Your website is one of your business’s most valuable assets. It has the potential to bring in new customers and new opportunities – but to do that effectively you need to keep it in good shape.

Use the 10 points below to work out where your website is on top form and which areas could use a little TLC.

Is your website doing its job?

I like to think of a website as a member of the team. You wouldn’t employ somebody without thinking about what you wanted them to do – and the same is true for your website.

1. Are you clear about the main thing you want people to do when they visit your website?

E.g. I want them to sign up for my email list, I want them to book a table, I want them to read my latest blog post.

This first point might seem a bit obvious but knowing why you want people to visit your website and what you want them to do when they get there underpins all the work you can do to improve your website.

You need to get super clear on the ‘why’ before we can talk about the ‘how’.

2. Do you know how many people visit your website each week and how many of them take the action(s) described in 1?

If you want to improve your results and get the best from your website, you need to know what’s happening. I recommend Google Analytics for tracking your website statistics.

Get the basics right

3. Is your website responsive (mobile-friendly)?

The number of people accessing your website via their mobile phone is likely to be upwards of 50% whatever industry you are in so it’s important that it works well on mobile (and tablet) as well as desktop. (If you’ve got Google Analytics set up you can find out exactly what devices your audience are using.)

The best way to check this is to get your phone out and look at your website. Does is look right? Is it easy to use?

Useful tool: Google’s Mobile Friendly Test

4. Is your website fast?

What counts as ‘fast’ is quite subjective but what you can guarantee is that most people will not wait around for a slow website. You can use the free tool below to get a time for your website.

I’ve heard 1.5 seconds as a recommended max time, which can be hard to achieve. The faster the better of course, but give yourself a tick if you come in at under 3 seconds.

Pingdom website speed test

5. Is your website is up-to-date?

This question refers to the content, not the technology. Does the header on your home page say Happy New Year in April? Are you advertising summer specials in the midst of winter? Is your events page stuck in 2015? Out of date websites are a big turn-off.

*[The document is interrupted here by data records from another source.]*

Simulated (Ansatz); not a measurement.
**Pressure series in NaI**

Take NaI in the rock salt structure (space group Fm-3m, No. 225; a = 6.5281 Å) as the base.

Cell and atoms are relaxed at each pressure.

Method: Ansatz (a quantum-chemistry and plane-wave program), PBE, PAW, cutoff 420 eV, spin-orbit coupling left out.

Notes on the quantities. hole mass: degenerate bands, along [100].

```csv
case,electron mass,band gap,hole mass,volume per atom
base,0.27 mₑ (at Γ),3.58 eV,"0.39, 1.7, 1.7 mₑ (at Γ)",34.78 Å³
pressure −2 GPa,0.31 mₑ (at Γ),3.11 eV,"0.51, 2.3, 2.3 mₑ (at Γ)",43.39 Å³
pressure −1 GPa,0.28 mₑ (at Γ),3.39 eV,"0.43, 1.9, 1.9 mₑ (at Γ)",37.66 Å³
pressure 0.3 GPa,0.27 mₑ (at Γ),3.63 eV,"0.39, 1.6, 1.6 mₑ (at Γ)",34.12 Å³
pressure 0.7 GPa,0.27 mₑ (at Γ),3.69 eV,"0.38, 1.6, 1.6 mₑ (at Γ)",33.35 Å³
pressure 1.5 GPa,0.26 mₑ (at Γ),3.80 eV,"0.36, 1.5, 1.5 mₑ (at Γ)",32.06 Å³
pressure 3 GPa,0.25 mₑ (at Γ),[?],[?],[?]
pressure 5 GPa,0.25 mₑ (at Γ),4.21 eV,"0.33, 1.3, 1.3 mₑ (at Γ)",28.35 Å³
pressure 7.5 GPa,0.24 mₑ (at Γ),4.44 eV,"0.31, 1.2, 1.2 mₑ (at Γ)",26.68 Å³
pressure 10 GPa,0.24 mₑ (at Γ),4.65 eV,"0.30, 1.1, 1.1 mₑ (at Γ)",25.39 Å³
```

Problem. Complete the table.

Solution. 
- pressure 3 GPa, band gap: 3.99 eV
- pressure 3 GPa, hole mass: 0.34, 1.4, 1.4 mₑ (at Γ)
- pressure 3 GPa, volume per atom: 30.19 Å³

6. Is your website safe and secure?

It’s hard to give a clear cut yes or no when it comes to security, it’s a matter of degree, but here are a few points to guide you:

  • If you use one of the well-known hosted website providers like Shopify then you should be okay (as long as you haven’t used an obvious password!).
  • If your website is regularly maintained, you take regular back-ups and you know you have put things in place to protect it then the answer is probably yes.
  • If you aren’t sure then answer ‘no’ because it’s a good idea to at least review it.

Improving results

7. Is your websites easy to find?

This is related to how well you rank in search results. Try some searches* on your company name or brand and your main services and location and see where you rank.

* Search results are personalised so to get more objective results you should do your searches using a ‘private browsing’ window (or ‘incognito window’ on Chrome).

8. Are there good reasons for people to visit your website?

Off the top of your head can you list 2-3 reasons for people to visit your website? E.g. information about your services, entertaining blogs posts, useful articles, inspiration.

9. Is your website easy to navigate?

Try to look at your website with fresh eyes. Are things easy to find? Is the menu layout clear (on mobile as well as desktop)? Is there a search box? It can also be useful to ask a couple of your customers how easy they find it to use.

10. Does each page on your website serve a clear purpose?

Look through them. Do they? Ask yourself what you want people to do on every page. Do you make it easy for them to do that? Again, you could ask some other people.

How did you website score?

Whatever the score, well done! You’ve now got a plan for making improvements 🙂

I purposely put the points in what I judge to be their order of importance. So, start from the top and work through any you answered ‘No’ to and make improvements, one thing at a time.

For example, if the first question you answered ‘No’ to was number 3 then your first job is to improve your website so it is mobile-responsive.

Take the improvements one step at a time like this and you can avoid overwhelm while knowing that you’re always working on the most important thing.